Search code examples
c#azureazure-queues

Azure triggered queue failing to delete


According to the documentation from here and here, numerous SO questions like this one, my understanding is that when a queued message fails the given number of times, in this case 5, it is moved from the current queue and into the poison queue automatically.

Unfortunately my limited experience has found this to be only partially true as when the job does fail the max dequeue count, it is added to the poison queue automatically but it is not removed from the original queue and is then reprocessed an apparently unchangeable, 10 minutes later, adding the same message to the poison queue, creating duplicates, still not removing it.

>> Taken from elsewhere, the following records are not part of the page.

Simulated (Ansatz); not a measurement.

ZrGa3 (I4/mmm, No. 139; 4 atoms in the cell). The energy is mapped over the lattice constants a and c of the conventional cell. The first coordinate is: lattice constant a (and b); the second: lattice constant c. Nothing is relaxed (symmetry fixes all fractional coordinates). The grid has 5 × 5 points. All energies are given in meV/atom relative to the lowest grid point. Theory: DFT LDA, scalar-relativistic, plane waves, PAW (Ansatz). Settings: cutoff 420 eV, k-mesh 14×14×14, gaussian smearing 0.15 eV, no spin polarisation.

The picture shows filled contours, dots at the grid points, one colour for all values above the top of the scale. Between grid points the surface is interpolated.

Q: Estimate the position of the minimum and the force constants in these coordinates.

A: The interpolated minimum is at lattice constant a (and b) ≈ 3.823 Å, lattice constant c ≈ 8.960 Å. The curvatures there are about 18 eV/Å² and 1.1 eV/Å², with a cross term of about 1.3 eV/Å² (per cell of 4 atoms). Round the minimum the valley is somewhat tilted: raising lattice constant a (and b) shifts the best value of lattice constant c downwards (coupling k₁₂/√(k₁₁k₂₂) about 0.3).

When I implemented my own IQueueProcessorFactory class, created a custom QueueProcessor while overwriting DeleteMessageAsync, I was able to confirm the method is being called when the exception is thrown 5 times and the method finishes without exceptions but the message in the queue remains. I have also tried deleting both the normal and poison queues.

The code I'm using:

public class Program
{
    private const string QUEUE_NAME = "some-queue";

    // Please set the following connection strings in app.config for this WebJob to run:
    // AzureWebJobsDashboard and AzureWebJobsStorage
    static void Main()
    {
        var config = new JobHostConfiguration();

        config.Queues.QueueProcessorFactory = new CustomFactory();
        var host = new JobHost(config);
        // The following code ensures that the WebJob will be running continuously
        host.RunAndBlock();
    }

    private class CustomFactory : IQueueProcessorFactory
    {
        public QueueProcessor Create(QueueProcessorFactoryContext context)
        {
            return new CustomQueueProcessor(context);
        }

        private class CustomQueueProcessor : QueueProcessor
        {
            public CustomQueueProcessor(QueueProcessorFactoryContext context) : base(context)
            {

            }

            protected override Task DeleteMessageAsync(CloudQueueMessage message, CancellationToken cancellationToken)
            {
                return base.DeleteMessageAsync(message, cancellationToken);
            }
        }
    }

    public static void QueueTrigger([QueueTrigger(QUEUE_NAME)] CloudQueueMessage message)
    {
        Console.WriteLine($"Processing message: {message.AsString}");
        throw new Exception("test exception");
    }
}

Everything works as expected except that the message remains in the original queue. I'm assuming, and hoping, the error is in my end and or that it's something stupid that I simply overlooked because I am new to queue's but after having spent almost 2 days trawling the internet for information, I am officially at a loss as what to do or try next.

Edit

While we did end up going with Service Bus, it is worth noting that we came up with an alternative which was to semi-manage the queue ourselves from within the queue trigger.

What this entailed was to check the dequeue count and if it is above the max dequeue (retry) count, simply return. This would signal to the caller that the message "successfully" processed which then removed it from the queue. The approach would result in almost the expected behavior in that the message would get added to the poison queue while being removed from the normal queue 10 minutes later.

It has the added benefit of continuing to work with future releases of the packages or updates to the queues themselves that would fix the original problem as the if would simply never be true.

public class Program
{
    private const int MAX_DEQUEUE_COUNT = 5;

    static void Main()
    {
        var config = new JobHostConfiguration();
        ...
        config.Queues.MaxDequeueCount = MAX_DEQUEUE_COUNT;
        ...
    }

    public static void QueueTrigger([QueueTrigger("some-queue")] CloudQueueMessage message)
    {
        if (message.DequeueCount > MAX_DEQUEUE_COUNT)
        {
            // prevents the message from indefinitely retrying every 10 minutes and ultimately creating duplicates within the poison queue.
            return;
        }

        // do stuff
    }

Solution

  • I'm about to give you a non-referenced-answer based on personal experience and what I've seen on StackOverflow. You are not the first person to have issues with automatic deadlettering and honoring the max dequeue count in regards to WebJob QueueTriggerAttributes. My recommendation is to sidestep the flakiness of Storage Queues + QueueTriggers in favor of using Service Bus Queues and Service Bus Triggers.

    As a messaging technology, Service Bus Queues are much more full-featured and are cost-comparable. The only real reasons I'd choose to use Storage Queues over Service Bus Queues is if you needed to store more than 80GB of messages, which is the Service Bus Queue limit with partitioning.